Orange Spice Lemongrass Tisane by Arbor Teas
Herbal Infusion / Flavoured
$9.95USD for 2.5oz


Arbor Teas has provided me with Orange Spice Lemongrass Tisane for the purposes of providing an honest review. I received this product at no charge to me and received no other compensation.

First Impressions

When I read the list of ingredients for Orange Spice Lemongrass Tisane, I was thinking to myself that I needed to keep this for when I have a sore throat or an upset stomach. The ingredients that make up this herbal infusion are: organic lemongrass, organic orange peel, organic cinnamon, organic ginger root, and natural cinnamon and orange flavouring. Typically, you can find a lot of lemongrass and ginger in herbal infusions that are meant for people feeling a bit under the weather. I know that for me, growing up, my mom made a lot of batches of ginger tea that had a bit of lemon and not quite enough honey to kill the spice of the ginger that she would slice up to put into the water. That said, let’s get into it!

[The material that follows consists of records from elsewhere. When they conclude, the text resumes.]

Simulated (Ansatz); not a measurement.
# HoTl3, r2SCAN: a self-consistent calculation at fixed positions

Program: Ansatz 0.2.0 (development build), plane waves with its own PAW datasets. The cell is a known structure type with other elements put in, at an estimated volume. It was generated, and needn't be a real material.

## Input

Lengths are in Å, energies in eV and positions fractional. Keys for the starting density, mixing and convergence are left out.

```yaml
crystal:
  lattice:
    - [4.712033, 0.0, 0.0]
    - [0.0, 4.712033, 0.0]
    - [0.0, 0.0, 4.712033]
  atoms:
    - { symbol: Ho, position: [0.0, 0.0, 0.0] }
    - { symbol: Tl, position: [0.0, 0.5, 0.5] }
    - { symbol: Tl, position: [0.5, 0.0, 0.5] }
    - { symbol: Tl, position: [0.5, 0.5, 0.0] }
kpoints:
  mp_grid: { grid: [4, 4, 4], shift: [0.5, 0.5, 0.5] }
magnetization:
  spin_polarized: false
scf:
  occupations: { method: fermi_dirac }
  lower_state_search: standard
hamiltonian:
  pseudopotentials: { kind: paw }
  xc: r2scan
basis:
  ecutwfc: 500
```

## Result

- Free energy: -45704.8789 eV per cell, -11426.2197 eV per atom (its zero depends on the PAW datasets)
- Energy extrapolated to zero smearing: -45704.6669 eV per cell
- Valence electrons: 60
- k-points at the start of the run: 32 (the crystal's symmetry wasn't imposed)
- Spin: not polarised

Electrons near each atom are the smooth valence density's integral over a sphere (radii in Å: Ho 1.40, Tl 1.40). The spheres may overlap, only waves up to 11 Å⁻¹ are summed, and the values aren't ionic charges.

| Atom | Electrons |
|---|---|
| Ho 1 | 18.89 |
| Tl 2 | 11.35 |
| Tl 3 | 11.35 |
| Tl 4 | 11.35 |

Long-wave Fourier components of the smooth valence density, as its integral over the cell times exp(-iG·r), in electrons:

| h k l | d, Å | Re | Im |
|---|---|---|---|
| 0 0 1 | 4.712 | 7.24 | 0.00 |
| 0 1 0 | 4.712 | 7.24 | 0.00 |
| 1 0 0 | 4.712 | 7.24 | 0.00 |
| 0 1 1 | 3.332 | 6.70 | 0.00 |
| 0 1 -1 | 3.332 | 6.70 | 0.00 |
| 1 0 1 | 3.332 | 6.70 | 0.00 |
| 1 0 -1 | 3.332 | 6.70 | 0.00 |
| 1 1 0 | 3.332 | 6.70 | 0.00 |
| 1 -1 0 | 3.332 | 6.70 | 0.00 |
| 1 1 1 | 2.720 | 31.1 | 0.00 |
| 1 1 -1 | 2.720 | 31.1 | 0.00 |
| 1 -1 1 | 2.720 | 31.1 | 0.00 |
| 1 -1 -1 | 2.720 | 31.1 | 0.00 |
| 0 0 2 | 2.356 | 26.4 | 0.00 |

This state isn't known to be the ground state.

The packaging is the same as the other sample that I received from Arbor Teas (Silver Needle), so I won’t be getting into about how their packaging is very cool and compostable (which I think is fantastic for the environment). This blend has a great lemongrass aroma to it as soon as I cut open the packaging. The lemongrass, orange peel, ginger root and cinnamon are all very obvious visually in this blend, with lemongrass clearly being the star. I can smell the lemongrass, orange, and ginger. It definitely reminds me of the lemon-ginger-honey ‘tea’ that my mom would make for me when I was sick, this leads to a very comforting feel the aroma of this blend.



Arbor Teas recommends steeping Orange Spice Lemongrass Tisane in boiling (100°C/212°F) water for 5 to 7 minutes. My initial steep of Orange Spice Lemongrass Tisane was for 6 minutes.

The nice thing about this being an herbal infusion is that you can’t really “oversteep” this. With tea blends that have tea leaves in them, you run the risk of ‘burning’ the leaves or oversteeping them, which can lead to very bitter or very astringent cups of tea. With herbal infusions, there are no tea leaves so you can’t really do much damage to them. That said, the longer you steep this blend, the more intense the ginger and cinnamon flavours will be, which may lead to a spicier cup.

First Taste

Orange Spice Lemongrass Tisane has a very bright fragrance to it – the orange and lemongrass play nicely together in bringing forward bold citrus scents, while the ginger is in the background with just a hint of spice. I can’t really smell the cinnamon after this has been steeped, but that’s fine by me as I didn’t really smell it in the dry leaf either. This herbal infusion steeps to a nice bright yellowy-orange, I quite like it! It’s a very cheerful colour. The taste is primarily lemongrass, with hints of orange and ginger. The ginger has a bit of spice to it, which was to be expected.


A Second Cup?

I typically don’t resteep herbal or fruit infusions, but I did try this one for a resteep. I found the flavours in the resteep to be very mild compared to the initial steep. The impact of the lemongrass wasn’t as strong, and the orange was hard to find in my cup. The ginger wasn’t as strong either, which led to it being a bit disappointing. I would say that this tisane is good for one steep.


My Overall Impression


I thought that Arbor Tea’s Orange Spice Lemongrass Tisane was just okay. This isn’t an herbal blend that I would have picked out for myself, mostly because of the lemongrass and ginger. It definitely does make me feel like I should have an upset stomach or be feeling under the weather while having this tisane because of what my mom used to make for me when I was sick. That said, the lemongrass and ginger flavours are strong and they go very well together. The longer you steep it, the stronger the ginger flavour will be in the resulting cup. I think that Orange Spice Lemongrass Tisane would be great if you’re looking for something to tame an upset stomach, or if you’re looking for a caffeine-free alternative to tea or coffee.